Environmental and development experts have provided insights on how drylands can contribute to the growth of agriculture and the larger economy in Africa.
The experts spoke at the first-ever digital Global Landscape Forum (GLF) conference held between June 2nd and 3rd. The major theme of the conference focused around Africa’s drylands and integrative restoration practices.
While delivering a keynote speech on Africa’s perspective on ecosystem restoration at the conference, the Executive Secretary of the United Nations Convention to Combat Desertification(UNCCD), Ibrahim Thiaw, explained that drylands are significant to economic growth in countries across Africa,
Mr Thiaw also debunked misconceptions he claimed were undermining the potentials and uniqueness of Africa’s dryland amidst ongoing restoration campaigns across the world.

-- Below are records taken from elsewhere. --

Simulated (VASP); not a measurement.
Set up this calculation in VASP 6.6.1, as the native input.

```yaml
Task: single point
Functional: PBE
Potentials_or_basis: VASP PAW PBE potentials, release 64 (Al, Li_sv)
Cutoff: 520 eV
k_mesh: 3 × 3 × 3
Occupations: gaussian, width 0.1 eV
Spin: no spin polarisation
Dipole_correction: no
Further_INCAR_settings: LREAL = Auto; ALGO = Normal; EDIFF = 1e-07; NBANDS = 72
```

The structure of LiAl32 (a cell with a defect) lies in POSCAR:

According to him, claims that drylands do not contribute much to the economy are untrue because in most drylands, people have lands as their only assets. He argued that in Africa, up to 70 per cent of the population depends on the primary sector, including drylands that represent up to 45 per cent.
Agriculture, livestock, inland fisheries, and tourism revenues are seamlessly possible in drylands, he explained.
Mr Thiaw stated that there’s a need to debunk myths being concocted and circulated about dryland regions across the world.
According to Aridity Index (AI), the United Nations’ Environment Programme (UNEP) explained drylands as the ratio between average annual precipitation and potential evapotranspiration, noting that drylands are lands with an AI of less than 0.65.
Mr Thiaw said the myth that drylands are not productive are untrue, adding that they provide the inhabitants with unique products and produce such as cereals, animal feed and non timber products.
He noted that almost 3 billion people live on the drylands globally. This people, he said, include 100 million pastoralists, adding that half of the world’s range land is found in dryland.
“The cotton industries would not survive without cotton coming from dryland,” he said.
“The world is just about to discover the nutritional and health values of shea butter, baobab and other cosmetic products that are uniquely produced in drylands.”
Speaking further, the UNCCD official also said the claim that drylands are not rich in biodiversity, and that they have little to offer in the climate crisis, is not true.
“The largest terrestrial behaviour found in the magnificent savannahs of African to the tiniest microorganism found in the large diversity of dryland habitats (Savannahs, ponds, rivers, wetland etc) are in the drylands,” he said.
Mr Thiaw noted that the large open spaces in dryland are major carbon sinks, adding that their management and mitigation provides a range of opportunities for organisms.
Similarly, the environmentalist said it is not true ‘drylands are wasteland, and they are not worth investing in’, adding that dryland harbors major extractive industries from oil production in the Middle-east to mineral extractions in dry Africa and Australia.
“The world is amazed by the clean energy potentials found in drylands,” Mr Thiaw said, adding that drylands are sources of healthy products and tourist attraction because of their unique landscape, wildlife and great diversity of people.
He noted that people living in dryland areas use little biomass and they are generally water efficient.
“People living in drylands either scarcely use the environment or they are forced to migrate because there would be no resources to sustain them.
“Change is homemade; it’s time to change our narratives on drylands in Africa. It’s time to reset, rethink Africa’s development and it is time to turn challenges into opportunities,” he said.
Providing additional insights in her remarks, Inger Anderson, Under-Secretary-General, United Nations Environment Programme (UNEP), explained that in order to reverse the damages that humanity has caused to the natural world, “there is an urgent need to mobilise and make a social movement”.
The official called for “a mass movement, a youth movement, a finance movement and a science movement to speed up Africa’s dryland restoration efforts”.
“It is a great opportunity to start delivering on sustainable development goals so that we can create that world of prosperity, equality and of peace,” she said.
Meanwhile, Salima Mohamoudou, a research associate at World Resource Institute(WRI), explained that ‘copy and paste solutions’ have proven not to be the best option to explore in drylands restoration efforts across the continent.
“There is no one-size-fits-all option. What has worked elsewhere like in the UK and U.S. may not work well for Africa,” she said.